Vasily Grossman (1905-1964) is among my favorite authors, and his best novel, Life and Fate, is my favorite twentieth century novel. (It is available in English translation, though it deserves a better translation than it has received to date.) Grossman’s reputation in Russia deservedly eclipses Solzhenitsyn’s and Pasternak’s, though his work is little known in the English-speaking world. Life and Fate is many things – an 800-page novel can afford to be – but, above all, it is as profound a statement on human freedom as I have ever read.

The Bones of Berdichev is a the first book-length biography of Grossman in English. The title refers to Berdichev, a city in Ukraine, where more than 18,000 Jews were slaughtered in three days in September 1941. One of them was Grossman’s mother. But this is not only a biography; it is also a history of the Holocaust, from a very personal viewpoint. As such, it is not light or enjoyable reading; it is dark, deeply moving, rewarding reading.

Grossman is nearly always in the foreground, but the Holocaust looms large, as it did for him, through his years as a renowned and gifted war correspondent, and through the official disgrace in which he lived his last years, as punishment for writing things the Soviet government did not want to be written.

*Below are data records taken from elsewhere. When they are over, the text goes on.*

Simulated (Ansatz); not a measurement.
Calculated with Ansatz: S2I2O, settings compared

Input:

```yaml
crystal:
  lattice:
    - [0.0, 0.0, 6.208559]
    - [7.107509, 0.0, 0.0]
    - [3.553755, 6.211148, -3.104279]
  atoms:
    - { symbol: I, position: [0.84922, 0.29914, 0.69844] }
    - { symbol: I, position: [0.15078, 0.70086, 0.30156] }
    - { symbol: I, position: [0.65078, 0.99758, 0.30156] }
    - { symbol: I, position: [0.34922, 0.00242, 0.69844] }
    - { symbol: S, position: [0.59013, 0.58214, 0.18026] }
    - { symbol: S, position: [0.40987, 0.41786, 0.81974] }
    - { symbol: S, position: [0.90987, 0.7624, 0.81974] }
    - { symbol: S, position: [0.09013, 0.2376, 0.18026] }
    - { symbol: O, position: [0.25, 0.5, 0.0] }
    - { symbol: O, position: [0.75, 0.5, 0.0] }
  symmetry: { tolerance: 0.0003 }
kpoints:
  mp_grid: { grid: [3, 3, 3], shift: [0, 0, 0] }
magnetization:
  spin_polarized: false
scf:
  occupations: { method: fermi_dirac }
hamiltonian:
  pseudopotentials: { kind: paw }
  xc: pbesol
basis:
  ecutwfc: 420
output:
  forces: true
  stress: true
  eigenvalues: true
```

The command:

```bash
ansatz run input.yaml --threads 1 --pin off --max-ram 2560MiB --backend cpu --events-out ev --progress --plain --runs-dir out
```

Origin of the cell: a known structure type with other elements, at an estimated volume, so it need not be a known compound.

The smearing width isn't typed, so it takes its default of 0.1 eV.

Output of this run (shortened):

As the Garrards note, “Grossman was in fact a man of deep contradictions, like the times in which he lived. His was a life full of moral, cultural and philosophical conflicts.” Such a life is interesting enough, but there is more. This is the life of “a human being who went through the fires of hell and emerged with his soul intact.” There is, therefore, much to admire, and much to learn.

In the Preface the Garrards demonstrate an unfortunate tendency to preach, but after that, this is as fine a scholarly biography as one might hope to encounter.